Eleven contextualised drivers of children’s digital play.
Figure 5 maps the drivers against existing models. Some align loosely with previous typologies. For instance, the drive to exert and express control links with SDT’s concept of autonomy (Deci and Ryan, 1985) and Katz et al.’s (1973b) category of confidence and status. Other drivers transcend previous models, offering novel contributions. The drive to collect, curate and classify partially intersects several previous ‘needs’. ‘Togetherness’ extends U&G’s category of ‘connections with others’, highlighting not just the need for connection, but also for disconnection and transgression. Similarly, the drives to create and to explore identities are not well accounted for in existing models, but could be understood as inflected across multiple past ‘needs’. The drive to explore deep interests somewhat aligns with U&G’s cognitive needs, but places greater emphasis on deeper understandings of childrenʼs interests in relation to their participation in socio-cultural practices, identity construction and fundamental enquiries about themselves and their worlds.
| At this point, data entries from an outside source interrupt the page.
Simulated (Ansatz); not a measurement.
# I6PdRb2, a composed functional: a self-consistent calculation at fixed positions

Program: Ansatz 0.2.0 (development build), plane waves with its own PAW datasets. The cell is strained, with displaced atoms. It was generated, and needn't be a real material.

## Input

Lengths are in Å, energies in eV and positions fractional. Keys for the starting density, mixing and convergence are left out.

Mapping of children’s digital play drivers and past models of motivation.
Though our study attended to children and primarily to their play with digital and video games, the framework may have broader applicability to other aspects of children’s digital play and experiences, and to the study of aspects of adults’ digital play. For example, the theorisation of contextualised digital play drivers could complement work such as Balanzategui’s (2023) study on ‘disturbing’ children’s YouTube genres, offering a perspective on why children engage with such content and how the ‘why’ may relate to children’s well-being. Our theorisation also resonates with the accounts of some adult accounts, in Orme’s (2022) study, of the reasons they choose to spectate in, rather than play, video games.
Limitations
First, we offer our analyses and findings as transferable, but not generalisable, given that they are context-specific, rather than systematically comparable across countries. As this article focused on theorising the concept of digital play drivers, findings are presented as indicative insights into how digital play drivers are exhibited within and across diverse settings. Future work could expand the sample size and scope of the analysis to systematically make comparisons within and across contexts. Second, our study focused on home contexts, as the primary spaces where children engage in digital play. It would be useful for future work to consider how the identified drivers might vary depending on the social settings in which children engage in digital play, such as in school or third spaces. Finally, the study’s participants were largely situated in urban areas, and further work could usefully investigate similar topics in rural areas.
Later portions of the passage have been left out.